A federal judge is halting the enforcement of a portion of Florida’s new property insurance reform law (SB 76) following a challenge filed by a roofing contractor.
According to the Insurance Journal, Chief U.S. District Judge Mark Walker granted an injunction on Sunday following a lawsuit filed by Gale Force Roofing and Restoration LLC that claimed the new law violates speech rights.
“We are thrilled Judge Walker carefully reviewed this case and this statute and believe he made the right decision that will ultimately serve to protect consumers in the state of Florida and ensure the Constitution remains the guidepost for future regulations,” said Zach Willard, a principal of Gale Force.

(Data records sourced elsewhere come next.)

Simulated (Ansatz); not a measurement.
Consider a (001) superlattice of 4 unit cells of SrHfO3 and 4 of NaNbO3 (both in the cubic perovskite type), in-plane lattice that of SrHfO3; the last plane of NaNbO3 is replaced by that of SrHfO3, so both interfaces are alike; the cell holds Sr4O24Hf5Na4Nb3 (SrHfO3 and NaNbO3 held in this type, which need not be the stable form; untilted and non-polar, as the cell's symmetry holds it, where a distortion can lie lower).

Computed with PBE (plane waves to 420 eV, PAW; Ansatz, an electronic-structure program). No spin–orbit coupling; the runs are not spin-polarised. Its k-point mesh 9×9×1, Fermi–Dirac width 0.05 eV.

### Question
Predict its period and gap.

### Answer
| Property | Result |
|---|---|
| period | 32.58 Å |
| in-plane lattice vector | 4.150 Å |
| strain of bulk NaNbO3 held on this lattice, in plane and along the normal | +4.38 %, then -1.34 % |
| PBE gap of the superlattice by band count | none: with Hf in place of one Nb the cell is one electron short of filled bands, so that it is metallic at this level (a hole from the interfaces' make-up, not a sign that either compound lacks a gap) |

SB 76 was signed into law on June 11 and went into effect on July 1. The new law targets how roof damage claims can be handled, with supporters claiming questionable and potentially fraudulent roof-damage claims are contributing to increased property insurance costs. The law poses restrictions on roofing contractors, including banning written or electronic communication that encourages, induces, or instructs someone to contact a contractor or public adjuster for the purpose of filing an insurance claim for roof damage.
According to the Tampa Bay Business Journal, Gale Force Roofing and Restoration LLC filed a lawsuit in June claiming this portion of the law that prohibits companies from soliciting homeowners violates commercial free speech and First Amendment rights.
“The act is an unconscionable attack on the right for homeowners to receive truthful information about how to repair and pay for the repairs to remedy damage they may have to their property,” the company’s attorneys wrote. “In reality, it is a thinly veiled attempt to prevent anyone from assisting homeowners from making valid insurance claims to repair their homes.”
Walker agreed this section of the law violates the First Amendment. According to the Insurance Journal, Walker said this portion doesn’t indicate that the ban only applies to speech that is “misleading, fraudulent, or concerning illegal activity.”
Prior to the halt, the law prohibited roofing contractors from using everything from door hangers to business cards, magnets and emails to solicit business. Legislators who supported the law said these prohibitions were intended to stop roofing contractors from pressuring homeowners into making repairs and charging insurance providers.
The state’s Department of Business and Professional Regulations Secretary Julie Brown disputed the First Amendment violation claim. In a court filing, Brown argued the law only prohibited advertisements if they encouraged homeowners to make a “roofing-insurance claim.”
In his 44-page decision, Walker said there is a difference between targeting disfavored conducts of practices and targeting anything that may lead to that conduct, adding the state failed to show why this ban on speech is a “reasonable fit for achieving its interest in reducing insurance costs.”
The law continues to remain a hot topic for roofing contractors, as the passing of this law could spur other states to enact similar laws and restrictions.
“The very fact that these issues and limitations were being debated in Florida should be worrisome for the entire country,” wrote Trent Cotney, CEO of Cotney Attorneys & Consultants. “If Florida insurers had been given permission to offer less coverage for older roofs, other states’ insurers could have followed their lead. And other lawmakers could have imposed similar restraints on roofing contractors’ actions.”